But the Irish factories represented by IBEC warned the move would cost 1,000 jobs in Irish factories and as many more in the service sector as both production and quality would fall as farmers exited the industry.

Mr Ciarán Fitzgerald of IBEC said the move had dramatically reduced the value of the industry, would stunt investment and had created a policy vacuum as to the sector's future.

Opposition also came from Irish Creamery Milk Suppliers' Association president Mr Pat O'Rourke, who had advocated the retention of the slaughter premium linked to production.

He said that small farms producing young animals, who sold their animals before they were entitled to draw their premiums, had been rewarded for the loss of those premiums by the farmers who purchased the animals. This would no longer happen and they stood to lose millions of euro.

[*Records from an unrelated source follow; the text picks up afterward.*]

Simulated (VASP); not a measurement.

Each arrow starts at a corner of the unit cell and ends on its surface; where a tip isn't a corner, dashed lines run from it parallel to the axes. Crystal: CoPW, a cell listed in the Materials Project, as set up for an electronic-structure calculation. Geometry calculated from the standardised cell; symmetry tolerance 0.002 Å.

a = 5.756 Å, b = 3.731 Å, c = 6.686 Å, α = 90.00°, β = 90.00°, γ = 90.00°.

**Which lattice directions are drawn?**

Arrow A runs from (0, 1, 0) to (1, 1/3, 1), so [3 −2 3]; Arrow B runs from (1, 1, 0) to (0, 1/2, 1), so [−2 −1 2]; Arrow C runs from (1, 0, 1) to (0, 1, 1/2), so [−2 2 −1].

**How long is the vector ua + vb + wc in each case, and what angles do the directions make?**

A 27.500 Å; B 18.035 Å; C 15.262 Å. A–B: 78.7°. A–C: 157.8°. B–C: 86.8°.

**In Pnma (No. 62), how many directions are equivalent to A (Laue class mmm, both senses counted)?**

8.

The president of the young farmers' organisation Macra na Feirme, Mr Thomas Honner, welcomed the move as the preferred option for his members.

Mr Tom Hayes, Fine Gael junior spokesman on agriculture, said the fact that subsidies would no longer be linked to the amount of food produced meant that Irish farmers could concentrate on developing high-quality produce.

Decoupling: what is it?

Decoupling, or breaking the link between farm production and EU subsidies, was at the centre of the CAP Reform package agreed in July.

It proposed paying farmers a single annual payment not linked to production based on the average payments they had been paid in the years 2000, 2001, 2002.

In return, farmers must now maintain land in "good agricultural condition" and meet a series of EU standards in relation to the environment, food safety and animal health on the livestock they keep.

An independent report has predicted that, following full decoupling, 10 per cent of Ireland's beef farmers will totally destock their land and dairy farm numbers will drop to 18,000 from the current 26,000 by 2012, but both beef and milk price increases and the need for lesser inputs will maintain farm income.